The Barefoot Contessa herself has been making rounds in the press following her recent memoir. The book, “Be Ready When Luck Happens”, chronicles Ina Garten’s life as a celebrity chef and her personal challenges and adventures that intertwined with her career.
Garten is a passionate cook, and she’s just as passionate in her beliefs about certain grocery items. After all, her unofficial slogan is “store-bought is fine.“ Garten has previously spoken about the only mayo she’ll ever use, and whether she believes certain herbs do or do not belong in dishes. But in a recent interview with the Wall Street Journal’s WSJ. Magazine, Garten revealed she also has some strong opinions about what eggs you should be using in her recipes.
Ina Garten’s Go-To Eggs
In her interview with WSJ. Magazine, Garten got pretty vulnerable about her life and career. She spoke on her marriage with husband Jeffrey, personal struggles she had to overcome, and how to find your passion in life. But, of course, she also gave some keen advice when it comes to cooking and baking. When asked if there was one cooking secret that applies to nearly everything she makes, Garten gave a surprising answer.

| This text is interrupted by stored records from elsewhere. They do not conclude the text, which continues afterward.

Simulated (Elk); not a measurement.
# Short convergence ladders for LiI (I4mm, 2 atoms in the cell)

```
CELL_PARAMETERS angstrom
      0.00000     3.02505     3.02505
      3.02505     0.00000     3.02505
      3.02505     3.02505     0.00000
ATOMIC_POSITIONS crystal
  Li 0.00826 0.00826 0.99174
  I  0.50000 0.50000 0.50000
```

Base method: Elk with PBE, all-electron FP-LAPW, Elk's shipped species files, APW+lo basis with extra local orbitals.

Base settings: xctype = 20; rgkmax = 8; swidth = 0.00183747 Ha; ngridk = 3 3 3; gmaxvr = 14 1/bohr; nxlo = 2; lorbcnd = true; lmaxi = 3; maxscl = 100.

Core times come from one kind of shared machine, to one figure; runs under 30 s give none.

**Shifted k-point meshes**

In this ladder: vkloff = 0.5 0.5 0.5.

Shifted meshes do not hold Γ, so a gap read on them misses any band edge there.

“When I had a specialty food store, I decided that extra large eggs were more egg per dollar than regular eggs,” she explained. “And I’ve had people tell me that their baking got better when they started using extra large eggs.”
That’s right—according to Garten herself, you should only use extra large eggs when baking and cooking. But does egg size actually make a difference?
What’s the Difference Between Regular and Extra Large Eggs?
Ultimately, the difference between egg sizes lies in the class that an egg lands in. The different egg classes defined as:
- Jumbo: 30 oz. (2.5 oz. per egg on average)
- Extra-large: 27 oz. (2.25 oz. per egg on average)
- Large: 24 oz. (2 oz. per egg on average)
- Medium: 21 oz. (1.75 oz. per egg on average)
- Small: 18 oz. (1.5 oz. per egg on average)
- Peewee: 15 oz. (1.25 oz. per egg on average)
So, can you substitute a medium egg with an extra large one? Kind of. If you’re making a simple recipe where the amount of liquid doesn’t really affect the final product—like fried rice—it shouldn’t matter all that much. But if it’s a more complicated recipe where the wet-to-dry proportions are crucial to its rise, like cakes or meringue, you might want to stick to what the recipe calls for.
If you’re still confused if you can substitute the egg size, Sauder’s Eggs has a helpful egg conversion chart on its website to follow. Ultimately the decision is up to you—though it hasn’t failed Ina yet!